27. The development of international law in the area of human rights over the last century has not only conferred rights on individuals. Rights have also come with responsibility and obligations, especially international criminal responsibility. One may recall the famous statement of the Nuremberg Tribunal, according to which:
“Crimes against international law are committed by men, not by abstract entities, and only by punishing individuals who commit such crimes can the provisions of international law be enforced.” (The United States of America, The French Republic, the United Kingdom of Great Britain and Northern Ireland, and the Union of Soviet Socialist Republics v. Hermann Wilhelm Göring et al., Judgment of 1 October 1946, in Trial of the Major War Criminals before the International Military Tribunal, Vol. I, Nuremberg 1947, p. 223.)
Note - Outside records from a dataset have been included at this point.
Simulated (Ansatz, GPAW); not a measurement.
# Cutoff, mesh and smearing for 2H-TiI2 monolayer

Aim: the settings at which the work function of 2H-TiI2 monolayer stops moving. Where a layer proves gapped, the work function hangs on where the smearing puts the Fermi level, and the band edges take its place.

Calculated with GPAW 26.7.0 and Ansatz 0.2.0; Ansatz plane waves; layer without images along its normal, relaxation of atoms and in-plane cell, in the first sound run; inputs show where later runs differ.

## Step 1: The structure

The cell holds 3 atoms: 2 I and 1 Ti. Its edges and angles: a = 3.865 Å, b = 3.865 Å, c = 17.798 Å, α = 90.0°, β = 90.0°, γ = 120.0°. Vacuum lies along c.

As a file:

28. Based on this principle of international criminal responsibility, international law has witnessed first ad hoc criminal tribunals, such as the Nuremberg and Tokyo Tribunals and, more recently, the ICTY and the ICTR, before the adoption in 1998 of the Rome Statute establishing the International Criminal Court. At the same time, the number of international crimes has expanded,
- 6 -
adding to the classical prohibitions of piracy and slavery crimes such as crimes against humanity, the crime of genocide, war crimes and the crime of aggression.
29. Now you may ask: how about other non-State actors? How about corporations? How about insurgents and rebels? How about civil society and non-governmental organizations? I do not think that we have enough time for all of them this morning. But let me say a few words on corporations. I think that the case of corporations is an area where there is a mismatch between rights and obligations under international law. Over the last century, international law has increasingly granted rights to corporations, ranging from certain rights similar to “human rights” to a variety of rights under bilateral and multilateral investment treaties. This has not been followed, however, by a clarification of their obligations, and even less so by the establishment of remedies in case of violations of international law.
30. It might be time to take a closer look at this, at least for two reasons. One is climate change. It is impossible to fight global warming successfully without the involvement of major corporations, particularly those active in fossil fuel production linked to greenhouse gas emissions. The second is the current inability of international law to grapple with the impact of rapid technological advances on human rights and freedoms. Today, individual freedoms, individuality and privacy are at risk of being affected or even manipulated by technological tools and social media platforms. Human rights and freedoms are not at risk here because of the State, but because of private entities.
31. In Europe, there are rigorous new privacy rights now, thanks to the General Data Protection Regulation adopted by the European Union. But how about the rest of the world? How do we protect personal data from being commoditized and traded every day without informed consent? How can we protect individuals against the dark side of technology? In my view, it can only be done through the rule of law. Legal defences need to be built against abusive behaviour arising from the use of such technological tools.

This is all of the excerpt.